To say that 2014 has for me been a difficult year is perhaps somewhat of an under-statement. At times it has been stressful and distressing. I’d first of all like to offer my sincere thanks to those close to me who have helped me through it. Knowing that I have folk to fall back on has been more important this year than it has ever been and the folk involved know who they are. Despite the difficulties, the year did provide enjoyable highlights and it is not a year that I would want to have missed. Commitments meant that patch birding for me was on the whole put on the back burner as I devoted what free time I did have to getting out and about to other places. Some of the highlights I mention below.

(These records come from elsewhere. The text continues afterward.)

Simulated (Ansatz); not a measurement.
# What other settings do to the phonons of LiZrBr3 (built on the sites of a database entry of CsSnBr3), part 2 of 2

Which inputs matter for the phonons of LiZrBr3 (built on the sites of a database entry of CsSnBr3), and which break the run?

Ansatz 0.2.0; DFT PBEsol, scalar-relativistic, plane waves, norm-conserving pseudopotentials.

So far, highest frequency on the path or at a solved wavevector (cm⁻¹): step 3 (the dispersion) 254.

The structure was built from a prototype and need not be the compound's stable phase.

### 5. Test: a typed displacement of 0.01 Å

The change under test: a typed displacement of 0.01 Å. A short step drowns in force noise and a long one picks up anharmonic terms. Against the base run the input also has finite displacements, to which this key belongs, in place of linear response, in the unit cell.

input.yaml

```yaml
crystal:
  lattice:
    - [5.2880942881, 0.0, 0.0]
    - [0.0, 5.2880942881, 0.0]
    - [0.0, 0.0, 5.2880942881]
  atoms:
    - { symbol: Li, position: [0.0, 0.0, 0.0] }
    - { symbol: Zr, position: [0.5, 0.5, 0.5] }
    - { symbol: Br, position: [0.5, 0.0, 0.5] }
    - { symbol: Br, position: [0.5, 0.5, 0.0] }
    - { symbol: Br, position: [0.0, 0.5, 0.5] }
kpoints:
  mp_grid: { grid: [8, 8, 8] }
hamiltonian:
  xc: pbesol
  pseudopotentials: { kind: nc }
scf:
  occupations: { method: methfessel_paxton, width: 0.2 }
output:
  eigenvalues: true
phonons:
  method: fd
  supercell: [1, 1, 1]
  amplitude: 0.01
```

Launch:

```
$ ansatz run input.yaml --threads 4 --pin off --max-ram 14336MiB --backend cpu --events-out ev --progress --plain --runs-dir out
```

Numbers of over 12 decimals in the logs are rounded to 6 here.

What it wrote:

In January Sam and I were invited by Blanaid Denman to visit RSPB Geltsdale. The focus of the day was to be Hen Harriers and happily we were able to watch two ringtail Hen Harriers that day. Sam and I were becoming involved in the RSPB Skydancer Project and we were filmed that day for an RSPB video. I must find out if the video has been released yet as I’m sure you’ll all want to watch it! The atmosphere at Geltsdale at this time of year was wonderful and we also managed to have sightings of the likes of Merlin and Black Grouse. In February the focus was on a Mallard and a Bittern, and yes other locomotives. That was the day I stood on a Mallard! That early morning adventure was excellent and provided a great chance for photography as we joined the photographic event before the event opened to the rest of the public at Shildon. Interesting enough, a blog about that day brought sixteen comments, more than I have ever had when the focus was on birds. Maybe I need to try train spotting!
My UK highlight of the year was when Sam and I had another very early morning in April when we visited the Upper Pennines with Martin Kitching. Sam had won this day out as a prize in the North East Photography competition run by the NHSN and NWT and as in the previous year he invited me along as the second person on the photography day with NEWT. We experienced a long and exciting day out in the field which began with sightings of Tawny Owl, Woodcock and best of all the Black Grouse lek. The atmosphere was never beaten throughout the rest of the year. Other notable highlights were twenty-two Whooper Swans, Rough Legged Buzzard, Red Grouse, Red-legged Partridge, Grey Partridge, Golden Plover, close up Common Snipe and Raven to name a few.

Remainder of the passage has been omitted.